Is Hip Hop an art form or a means to objectify women?
Posted by adminFeb 9
The Smithsonian Institution is organizing an exhibit on hip-hop. Can you equate the message and music with, say, Jazz? Or is it a lot of posing with bling and young chicks?
Feb 9
The Smithsonian Institution is organizing an exhibit on hip-hop. Can you equate the message and music with, say, Jazz? Or is it a lot of posing with bling and young chicks?
8 comments
Comment by Galan A on February 9, 2010 at 12:13 am
Hip hop is often a highly sexualized art form. If you have trouble accepting that, then it’s easy to look down on it. Having said that, some of the artists do exhibit a tremendous amount of intelligence in their take on religious, political, and other social matters. You can’t paint hip hop with one big brush, which is what many who are troubled by it find easier to do than contemplating lyrics and making judgments about artistic merit.
Comment by sca on February 9, 2010 at 12:13 am
I would say that it is no art, even though the definition of art is the expression of feelings. I personally do not believe this music can be defined as art. I would say it is just posing.
Comment by annierose on February 9, 2010 at 12:13 am
posing and bling with young chicks. it’s sad that there are women willing to look that trashy for a buck. it’s even more sad someone is trying to call it art. imo, art should be thought provoking, a thing of beauty, or making a statement. the only statement hip hop makes is that it is ok to make someone look like a ‘** for a buck.
Comment by baritenor_ricardo on February 9, 2010 at 12:13 am
I think that it goes both ways because for ppl like Kanye West and Missy Elliot it’s a art form, but for others it’s hustle.
Comment by LeMat on February 9, 2010 at 12:13 am
Can’t it be both? Victorian oil paintings were explicitly objectifying women, but were also clearly a detailed art form. I don’t think you can get a straight answer here, because one doesn’t necessarily rule the other out.
Now, do its merits outweight its flaws? That’s a more interesting question.

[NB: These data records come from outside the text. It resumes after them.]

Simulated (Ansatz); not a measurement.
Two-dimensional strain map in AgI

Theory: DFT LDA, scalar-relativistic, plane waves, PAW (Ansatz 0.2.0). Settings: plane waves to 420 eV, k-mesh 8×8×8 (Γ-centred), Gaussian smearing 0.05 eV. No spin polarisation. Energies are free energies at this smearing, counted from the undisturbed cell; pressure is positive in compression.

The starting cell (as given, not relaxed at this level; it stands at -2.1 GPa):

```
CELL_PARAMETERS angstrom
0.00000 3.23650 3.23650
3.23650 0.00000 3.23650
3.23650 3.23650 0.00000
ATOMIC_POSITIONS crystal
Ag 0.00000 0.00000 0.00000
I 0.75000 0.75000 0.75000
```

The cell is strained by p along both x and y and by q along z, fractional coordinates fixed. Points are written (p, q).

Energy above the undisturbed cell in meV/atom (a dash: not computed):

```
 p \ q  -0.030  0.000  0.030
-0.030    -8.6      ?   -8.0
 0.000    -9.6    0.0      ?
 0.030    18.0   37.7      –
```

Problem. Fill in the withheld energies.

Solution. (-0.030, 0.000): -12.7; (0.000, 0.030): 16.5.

I’d answer that it was certainly an art form at its inception - Run DMC, Grandmaster Flash, the Beastie Boys… that was art.
Has it lost its ability to exist as a creative medium? Ask Taleb Kweli and Sage Francis; I don’t think so. There’s a very specific brand of (pretty bad, in my humble, unauthoritative opinion) hip hop that receives a lot more air time and mainstream attention that seems to have much less to say than hip hop-inspired slam poets and rappers that don’t make millions, and they’re no reason to throw out the whole medium as worthless.
Comment by nodumgys on February 9, 2010 at 12:13 am
of corse
Comment by sternman9000 on February 9, 2010 at 12:13 am
Hip Hop is a form a expression that allows people of a limited education to get into the spot light and make a statement. Regardless of what the statement is, they are making it and more educated people should listen because I really believe that these Hip Hop guys represent a good chunk of Mainstream Thought.
Comment by Gypsy on February 9, 2010 at 12:13 am
Like many things it didn’t start out that way…I mean sugar hill gang weren’t about that. "I don’t mean to brag I don’t mean to boast but we like hot butter on our breakfast toast" C’mon now. Yes there is a thing about taking 1/2 and busting them out, but I would just attribute that to men being men, and hip hop (as of now) is all about them. I mean I can only think of 4 hip hop females. Missy, M.C. Lyte, Da Brat, and Queen Latifa. I know they could be considered old school, but as a whole this is a "new" art form of American culture and it got a lot of years left…who knows what is possible.